The staff is hard working and labor for low pay. Their dedication is apparent in the way they treat their charges, and speak enthusiastically about them. Their work is a true ministry. This is literally true: Although none of the people we met is a minister, all who work there are Christians who are showing these kids the love God and Christ Jesus has for each of us.
Not all of these children will be success stories, but this little ministry in South Carolina will certainly help them through a tough time in their short lives.
By the way, the home is called Miracle Hill. This is because it is located on a hilltop, but it is also because a severe storm was headed for the home during a particularly critical construction day. Prayers were said and the storm miraculously parted and went on either side of the construction site. A worker who was helping that day called this Miracle Hill, and the name has stuck.
They have other ministries as well: A boys' shelter, several rescue missions, a shelter for battered women and children, monthly grocery provision for hindreds of families, addiction recovery, and several thrift stores. They can use your help in many ways: donations, work, and prayer.

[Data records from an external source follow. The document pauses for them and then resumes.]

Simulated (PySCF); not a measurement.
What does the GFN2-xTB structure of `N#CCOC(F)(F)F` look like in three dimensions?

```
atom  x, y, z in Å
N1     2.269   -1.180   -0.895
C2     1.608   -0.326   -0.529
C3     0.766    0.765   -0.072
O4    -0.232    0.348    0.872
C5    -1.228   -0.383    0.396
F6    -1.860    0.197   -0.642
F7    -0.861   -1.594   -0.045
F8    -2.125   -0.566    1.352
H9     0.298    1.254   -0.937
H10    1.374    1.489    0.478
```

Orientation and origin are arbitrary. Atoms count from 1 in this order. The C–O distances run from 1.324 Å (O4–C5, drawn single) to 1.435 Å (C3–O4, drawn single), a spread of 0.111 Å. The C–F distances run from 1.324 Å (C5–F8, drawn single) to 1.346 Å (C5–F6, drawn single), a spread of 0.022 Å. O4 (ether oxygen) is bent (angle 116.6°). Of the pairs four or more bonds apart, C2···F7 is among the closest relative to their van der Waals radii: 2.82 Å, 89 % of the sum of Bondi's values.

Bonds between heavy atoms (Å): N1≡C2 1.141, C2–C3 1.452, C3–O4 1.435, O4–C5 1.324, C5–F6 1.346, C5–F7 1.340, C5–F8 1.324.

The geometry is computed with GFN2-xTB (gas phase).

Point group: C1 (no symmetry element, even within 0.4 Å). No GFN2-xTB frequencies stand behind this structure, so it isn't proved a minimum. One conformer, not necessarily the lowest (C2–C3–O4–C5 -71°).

The president and CEO of the ministry wrote a book about the repeated provision of God over the years that it has been in operation. It is entitled God Wears His Own Watch, Glimpses of God & Answered Prayer at Miracle Hill, by Reid Lehman. The title refers to the fact that God provides on His timetable, not man's. It is a quick and inspiring read and you can get a copy on Amazon.
We were touched and blessed by these kids and their temporary parents. One of them, a budding artist named Zachary, made a sketch of two of us and presented it to me. I think you will agree that it is a nearly perfect likeness of both of us.
Thank you Zachary and all the others. You made our day.